Participants prepare for the U.N. Human Rights Council's 22nd session in Geneva on Monday. (AFP-Yonhap News) Participants prepare for the U.N. Human Rights Council's 22nd session in Geneva on Monday. (AFP-Yonhap News)

Proponents are coordinating the details for the commission of inquiry, which would mark the most credible, systemic and far-reaching probe to date into its rampant abuses and also lay the groundwork for bringing the leadership to account in the future, experts say.

“By creating a COI, the U.N. would be publicly acknowledging that after nine years of monitoring human rights in North Korea, it has found no improvements in the widespread and systematic rights violations perpetrated by the North Korean government,” said Roberta Cohen, a non-resident senior fellow at the Brookings Institution and co-chair of the Committee for Human Rights in North Korea, a nongovernmental organization.

The UNHRC has approved resolutions against the North every year since 2005.

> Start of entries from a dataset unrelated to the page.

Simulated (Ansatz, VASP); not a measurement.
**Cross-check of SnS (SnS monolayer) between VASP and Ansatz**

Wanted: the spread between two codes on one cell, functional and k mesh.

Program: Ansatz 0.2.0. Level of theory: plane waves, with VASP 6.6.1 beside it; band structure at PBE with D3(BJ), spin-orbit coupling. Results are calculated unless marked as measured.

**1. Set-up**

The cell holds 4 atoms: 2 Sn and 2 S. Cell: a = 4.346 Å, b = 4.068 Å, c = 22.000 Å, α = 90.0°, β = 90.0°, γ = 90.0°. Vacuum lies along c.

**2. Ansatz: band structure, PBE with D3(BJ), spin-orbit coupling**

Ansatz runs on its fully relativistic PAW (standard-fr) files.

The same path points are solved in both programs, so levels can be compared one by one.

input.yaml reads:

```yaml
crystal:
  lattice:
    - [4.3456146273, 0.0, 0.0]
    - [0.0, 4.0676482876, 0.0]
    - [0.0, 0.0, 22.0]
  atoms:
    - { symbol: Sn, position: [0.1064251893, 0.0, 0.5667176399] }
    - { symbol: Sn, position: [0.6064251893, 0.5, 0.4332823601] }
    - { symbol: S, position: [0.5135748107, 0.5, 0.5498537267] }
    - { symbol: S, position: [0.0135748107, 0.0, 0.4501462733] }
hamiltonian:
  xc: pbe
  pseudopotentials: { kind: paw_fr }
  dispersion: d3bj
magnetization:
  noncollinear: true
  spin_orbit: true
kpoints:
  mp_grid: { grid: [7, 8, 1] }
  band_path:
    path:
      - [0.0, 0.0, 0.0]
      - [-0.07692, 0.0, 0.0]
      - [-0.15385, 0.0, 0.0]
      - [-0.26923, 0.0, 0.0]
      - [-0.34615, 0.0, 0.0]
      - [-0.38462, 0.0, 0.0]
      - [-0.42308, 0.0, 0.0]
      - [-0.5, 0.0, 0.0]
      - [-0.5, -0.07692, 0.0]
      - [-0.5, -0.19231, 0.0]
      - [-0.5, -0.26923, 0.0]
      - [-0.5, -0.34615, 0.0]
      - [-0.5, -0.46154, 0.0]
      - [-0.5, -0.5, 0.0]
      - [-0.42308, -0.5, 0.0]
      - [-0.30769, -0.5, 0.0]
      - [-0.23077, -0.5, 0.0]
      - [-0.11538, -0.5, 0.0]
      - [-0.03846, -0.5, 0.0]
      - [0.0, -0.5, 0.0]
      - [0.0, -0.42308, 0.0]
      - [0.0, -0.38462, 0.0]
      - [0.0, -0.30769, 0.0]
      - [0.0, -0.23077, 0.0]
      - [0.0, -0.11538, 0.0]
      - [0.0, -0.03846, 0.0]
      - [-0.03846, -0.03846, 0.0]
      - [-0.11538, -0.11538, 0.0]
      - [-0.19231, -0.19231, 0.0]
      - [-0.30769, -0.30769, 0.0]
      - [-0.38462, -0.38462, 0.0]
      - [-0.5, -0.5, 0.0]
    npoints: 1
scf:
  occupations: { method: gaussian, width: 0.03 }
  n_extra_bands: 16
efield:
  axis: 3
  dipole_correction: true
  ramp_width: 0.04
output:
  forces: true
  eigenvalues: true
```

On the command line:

“And that it is time for the U.N. to determine whether these are crimes against humanity, the gravest human rights abuses committed, and ones that demand accountability,” she said via email from Washington.

Its establishment would significantly strengthen the world body’s scrutiny into North Korea’s dire human rights conditions, which has been handled by a special rapporteur.

The regime’s continuing defiance has sparked calls for a more extensive scheme with additional human and financial resources such as a COI or fact-finding mission.

The drive for a COI has in recent months drawn support from top U.N. officials including High Commissioner for Human Rights Navi Pillay and Special Rapporteur on human rights in North Korea Marzuki Darusman.

Pillay last month called for a full-fledged international inquiry into the “deplorable” human rights situation that has “no parallel anywhere else in the world.”

The resolution is backed by a number of countries including South Korea, the U.S. and Canada.

“There is international support (for a fact-finding group). As Pillay and Darusman raised the need for one, we have a fundamental idea that we tune in to the general international position,” a senior Foreign Ministry official told reporters on Tuesday on condition of anonymity.

For the passage, the resolution must get approval from more than half of the commission’s 47 members.

The absence of China, Russia and Cuba, which are rotating out this year, left Venezuela as the only likely challenger, providing a “real possibility” for a sufficient majority if not a consensus, said Phil Robertson, deputy director of Human Rights Watch’s Asia division.

Beijing in particular has been taking flak for repatriating defectors under a decades-old pact with Pyongyang, despite the torture, detention, forced labor or public executions ahead at home.

“We’re seeing a tremendous surge of interest and support in the international community in a commission of inquiry, so we’re confident that the HRC will create a substantial inquiry mechanism,” he said via email from Bangkok.

“What remains to be determined is the terms of reference for this inquiry, the timeline, personnel and resources, and other key determinants on how the COI would actually function.”

Despite China’s shielding of its rogue ally, the COI’s findings would make it difficult for Beijing’s ruling elite trumpeting a peaceful rise and global leadership, said Greg Scarlatoiu, executive director of the Washington-based HRNK.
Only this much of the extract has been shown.